When We Try to Control Things That Are Out Of Our Control
The way in which we interact with life can bring us joy and success. It can also bring us suffering and pain. Sometimes, we don’t notice what it is that leads to joy and success, nor to pain and suffering. It seems to be the luck of the draw. What works for us in one situation does not always seem to work for us in other situations.
When we are constantly operating from pain and suffering, we become caught in a cycle where the reduced quality of our interactions causes suffering which, in turn, results in reduced quality of interactions. When we reduce the quality of our interactions, we remove the potential for living what we might think of as a good life. It can become a struggle for what we believe is “right”.
I wonder, as we fight for our truth in our interactions with others, whether we might be also fighting for control?
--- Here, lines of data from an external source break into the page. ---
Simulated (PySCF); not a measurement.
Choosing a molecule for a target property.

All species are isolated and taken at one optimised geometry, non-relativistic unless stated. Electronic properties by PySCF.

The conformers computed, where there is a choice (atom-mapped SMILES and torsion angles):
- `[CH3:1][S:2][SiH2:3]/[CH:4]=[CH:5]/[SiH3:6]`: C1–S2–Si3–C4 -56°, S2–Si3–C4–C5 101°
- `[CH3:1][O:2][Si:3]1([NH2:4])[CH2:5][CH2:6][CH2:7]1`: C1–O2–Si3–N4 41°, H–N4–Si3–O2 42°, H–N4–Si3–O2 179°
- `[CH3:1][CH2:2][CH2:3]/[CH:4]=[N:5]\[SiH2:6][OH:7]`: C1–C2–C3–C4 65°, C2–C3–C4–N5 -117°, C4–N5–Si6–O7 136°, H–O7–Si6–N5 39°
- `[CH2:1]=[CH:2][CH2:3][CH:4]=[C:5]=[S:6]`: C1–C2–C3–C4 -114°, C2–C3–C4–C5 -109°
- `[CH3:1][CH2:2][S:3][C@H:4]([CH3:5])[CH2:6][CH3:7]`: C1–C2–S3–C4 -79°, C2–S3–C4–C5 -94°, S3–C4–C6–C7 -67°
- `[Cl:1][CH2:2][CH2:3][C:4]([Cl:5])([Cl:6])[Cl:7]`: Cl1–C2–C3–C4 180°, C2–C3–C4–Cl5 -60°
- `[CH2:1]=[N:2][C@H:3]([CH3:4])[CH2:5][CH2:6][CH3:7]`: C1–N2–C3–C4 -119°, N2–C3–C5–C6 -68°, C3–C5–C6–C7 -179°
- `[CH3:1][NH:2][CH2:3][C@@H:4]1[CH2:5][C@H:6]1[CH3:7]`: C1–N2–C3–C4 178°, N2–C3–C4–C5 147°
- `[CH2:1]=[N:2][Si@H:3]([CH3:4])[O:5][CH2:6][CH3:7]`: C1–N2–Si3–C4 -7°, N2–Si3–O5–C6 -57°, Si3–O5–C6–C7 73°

Circles of Control, Influence and Concern
Throughout our lives, we will encounter things that we can control, things that we can influence and things that may concern us but over which we have no control. A very simple example of this might be:
That which I can control – What I wear today
That which I can influence – What my husband wears today
That which I cannot control – The weather
We can apply this approach more broadly in our everyday interactions with life.
As an example of this, a few years back, I was working in a role that I loved, with an amazing manager. He left the organisation and a new manager came on board. My new manager and I did not hit it off. I wasn’t sure why, but every interaction with him felt like a challenge. Even the most innocent of actions on my part seemed to generate reactions in him that I didn’t expect. I couldn’t understand what was happening.
Applying the circles, they looked something like this:
That which I can control – How I am being, how I respond to situations, the work that I am doing, my mindset with regard to work, how I use my mindset at work.
That which I can influence – My relationship with my manager, my relationship with my staff, my relationship with my customer
That which I cannot control – The behaviours of my manager, the way in which my manager interprets situations
In this particular situation, I remember feeling quite frustrated. I was trying to do my job in a way that had worked fabulously with my previous manager. However, my new manager seemed to have assumed the worst of me. What I can see now is that much of my suffering in my interactions with this manager came from me unwittingly assuming that I could control aspects of the situation that were out of my control. I had, without realising, felt that I could control how he interacted with me, what would come of those interactions and so forth.
What I thought I could control or, what I wanted to control, was very different to what I genuinely could control.
What is it that leads us to feel as though we can control that which we can’t control? What would it be useful to shift so that how we are seeing the circles aligns with life?
The actions that we take in the world – including what we see as inside and outside of our control – are influenced by our way of being. What is that? I hear you ask.
Our way of being is the combination of what we are saying to ourselves (and others), what emotions we are operating from, and how we are holding these in our body. From our way of being, some actions are possible and some are not. We observe the world from our way of being, which means that we will interpret the world differently from different ways of being. When we see something as inside or outside our control, we are doing so from our way of being.
In the case of my situation with my manager, my way of being was centred in a strongly-held view that my manager was wrong and I was the victim. I held my manager being wrong as a truth. Because my way of being was cemented in a perception of “wrongness”, I thought that I could control this outcome – “right” would prevail. It took me a while to realise that there was no right and wrong in this situation. When I was able to do that, I was able to shift who I was being in the world – I was no longer the guardian for “right”.
What was interesting was that once I shifted how I was viewing the world and, in particular, how I was viewing my manager, I was able to see what was within my circles of control, influence and concern. And, once I could see what was in each of these circles, I could look at what way of being would enable me to accept those circles (at that point in time).
When we understand what appears able to be controlled, able to be influenced and of concern to us, we can start to look at how we grow our circle of influence so that we can increase our proactiveness in the world.
Bringing it All Together
Different ways of being make different actions and behaviours available to us, meaning that we observe the world differently from different ways of being. If we can understand the way of being from which we are operating, we can understand how we are seeing ourselves with regard to our circles of control, influence, and concern. And, if we can understand how we are seeing the circles, we can understand how we can accept those boundaries and, eventually grow or shrink them as appropriate.